Data
Standard Deviation vs Variance: When to Use Which
Variance and standard deviation both measure how spread out a dataset is. They’re mathematically twins — variance is just standard deviation squared. So why do we have both, and when do you reach for which one?
The Formulas
Variance (population): σ² = Σ(xᵢ − μ)² ÷ N
Standard deviation (population): σ = √σ²
For a sample, divide by n − 1 instead of N (Bessel’s correction):
Sample variance: s² = Σ(xᵢ − x̄)² ÷ (n − 1)
Compute either in our Standard Deviation Calculator.
Why Two Numbers For The Same Thing?
Variance is mathematically convenient — it’s additive for independent variables, plays nicely in regression, and is the workhorse of ANOVA and most inferential statistics.
Standard deviation is interpretable — it’s in the same units as your data. If you measured customer ages, σ is in years. Variance is in “years squared,” which means nothing to anyone outside a stats class.
The Rule of Thumb
- Reporting and communication: use standard deviation.
- Analysis and modeling: use variance.
Sample vs Population: Which N?
If you have every data point in your population (e.g., every employee at a 50-person company), divide by N. If you have a sample drawn from a larger population (almost every real-world case in business analytics), divide by n − 1. Spreadsheet functions: STDEV.P/VAR.P for population, STDEV.S/VAR.S for sample.
The Empirical Rule (For Roughly Normal Data)
- ~68% of data falls within ±1 SD of the mean
- ~95% within ±2 SD
- ~99.7% within ±3 SD
This is what makes SD useful as a “typical deviation” measure.
Worked Example
Five customer order values: $40, $42, $50, $55, $63. Mean: $50.
- Squared deviations: 100, 64, 0, 25, 169 → sum 358
- Sample variance: 358 ÷ 4 = 89.5
- Sample SD: √89.5 ≈ $9.46
You’d tell a stakeholder: “Average order is $50, with a typical spread of about ±$9.” You wouldn’t say “variance is 89.5 dollars-squared.”

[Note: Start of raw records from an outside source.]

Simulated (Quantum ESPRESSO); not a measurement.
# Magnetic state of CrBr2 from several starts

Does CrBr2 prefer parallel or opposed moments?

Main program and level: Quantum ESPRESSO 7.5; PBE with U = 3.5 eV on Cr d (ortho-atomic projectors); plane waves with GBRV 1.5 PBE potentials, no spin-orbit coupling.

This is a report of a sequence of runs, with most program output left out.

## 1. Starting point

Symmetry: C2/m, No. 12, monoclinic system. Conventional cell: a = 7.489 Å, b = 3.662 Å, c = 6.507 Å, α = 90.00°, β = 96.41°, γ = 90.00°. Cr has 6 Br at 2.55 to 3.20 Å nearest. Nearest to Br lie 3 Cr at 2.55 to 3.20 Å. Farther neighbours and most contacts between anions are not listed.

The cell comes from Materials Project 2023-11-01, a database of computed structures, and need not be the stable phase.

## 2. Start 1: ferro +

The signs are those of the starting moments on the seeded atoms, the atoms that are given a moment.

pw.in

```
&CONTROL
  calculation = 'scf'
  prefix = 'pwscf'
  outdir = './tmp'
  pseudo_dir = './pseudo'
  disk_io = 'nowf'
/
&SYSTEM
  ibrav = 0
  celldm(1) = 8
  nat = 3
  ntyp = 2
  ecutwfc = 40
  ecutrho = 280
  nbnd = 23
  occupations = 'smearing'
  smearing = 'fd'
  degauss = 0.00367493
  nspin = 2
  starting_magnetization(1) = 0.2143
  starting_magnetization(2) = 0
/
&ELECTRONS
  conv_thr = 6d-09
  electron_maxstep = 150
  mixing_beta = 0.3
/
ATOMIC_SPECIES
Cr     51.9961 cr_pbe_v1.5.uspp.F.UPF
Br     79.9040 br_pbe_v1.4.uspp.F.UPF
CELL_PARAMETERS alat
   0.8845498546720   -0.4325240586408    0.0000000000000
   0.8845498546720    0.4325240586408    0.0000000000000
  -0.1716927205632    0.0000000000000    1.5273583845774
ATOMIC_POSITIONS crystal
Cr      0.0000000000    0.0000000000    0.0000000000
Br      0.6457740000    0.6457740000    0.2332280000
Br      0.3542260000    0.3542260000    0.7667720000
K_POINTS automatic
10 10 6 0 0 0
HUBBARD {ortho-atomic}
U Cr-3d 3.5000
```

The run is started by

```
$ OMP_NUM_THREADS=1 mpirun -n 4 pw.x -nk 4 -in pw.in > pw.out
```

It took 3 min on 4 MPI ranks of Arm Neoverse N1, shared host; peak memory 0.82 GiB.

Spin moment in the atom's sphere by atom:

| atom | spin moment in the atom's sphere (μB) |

Coefficient of Variation: SD in Context
SD alone can mislead. A SD of $9 is huge for $50 orders but tiny for $50,000 orders. The coefficient of variation (CV) = SD ÷ mean normalizes it. CV of 0.19 (above) means the spread is 19% of the average.
FAQs
Why divide by n−1? Sample variance with N underestimates the true population variance. Subtracting one degree of freedom corrects the bias.
Is high SD bad? Not inherently — it just means more variability. Whether that’s good (diverse customer base) or bad (unstable manufacturing) depends on context.
Can SD be negative? No. It’s a square root of a sum of squares — always ≥ 0.